FastText - First Steps

Today I tried a new Facebook tool for text classification called fasttext.

I am using a famours twitter dataset for this tutorial. You can download it right here: http://help.sentiment140.com/for-students. The fasttext installation is quite easy (you find a tutorial in the official github repository).

First you have to prepare this dataset to fit the format of fasttext. Each label (class) is prefixed with __label__.

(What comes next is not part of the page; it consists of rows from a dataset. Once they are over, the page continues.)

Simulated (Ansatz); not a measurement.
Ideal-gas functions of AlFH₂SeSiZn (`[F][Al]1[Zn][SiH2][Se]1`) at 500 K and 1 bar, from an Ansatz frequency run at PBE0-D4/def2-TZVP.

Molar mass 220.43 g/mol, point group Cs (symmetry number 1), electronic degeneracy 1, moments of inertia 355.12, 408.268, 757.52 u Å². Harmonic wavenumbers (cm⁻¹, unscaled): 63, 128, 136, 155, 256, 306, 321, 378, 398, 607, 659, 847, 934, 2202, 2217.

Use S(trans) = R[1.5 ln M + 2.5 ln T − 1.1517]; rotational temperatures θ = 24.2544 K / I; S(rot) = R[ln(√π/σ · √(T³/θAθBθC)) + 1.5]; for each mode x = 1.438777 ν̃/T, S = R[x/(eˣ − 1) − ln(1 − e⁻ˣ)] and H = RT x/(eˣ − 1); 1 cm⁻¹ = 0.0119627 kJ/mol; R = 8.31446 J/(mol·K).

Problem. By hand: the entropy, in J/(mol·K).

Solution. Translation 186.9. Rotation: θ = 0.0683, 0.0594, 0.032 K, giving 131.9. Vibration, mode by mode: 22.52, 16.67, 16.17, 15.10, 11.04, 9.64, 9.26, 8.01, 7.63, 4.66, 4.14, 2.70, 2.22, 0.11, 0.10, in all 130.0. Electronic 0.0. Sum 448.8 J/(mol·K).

unzip trainingandtestdata.zip 
cut -d, -f1,6- training.1600000.processed.noemoticon.csv > trainingsset.csv #remove unused columns

sed -i -e 's/^"0"/__label__neg /g' trainingsset.csv
sed -i -e 's/^"2"/__label__neutral /g' trainingsset.csv
sed -i -e 's/^"4"/__label__pos /g' trainingsset.csv

Now you can train a new model like this:

./fasttext supervised -input trainingsset.csv -output model

The package also provides a test-mode to calculate the precision and recall. But first you have to reformat the testdata like the trainingsset before:

cut -d, -f1,6- testdata.manual.2009.06.14.csv > testdata.csv

sed -i -e 's/^"0"/__label__neg /g' testdata.csv
sed -i -e 's/^"2"/__label__neutral /g' testdata.csv
sed -i -e 's/^"4"/__label__pos /g' testdata.csv
./fasttext test model.bin testdata.csv

With this dataset I get a recall and precision of 0.783 which is not bad, but also not quite good. I'll take a deeper look at the optimization possibilities but I am optimistic :) It's also strange, that the twitter trainingsset does not include any neutral elements, although the documentation indicates it.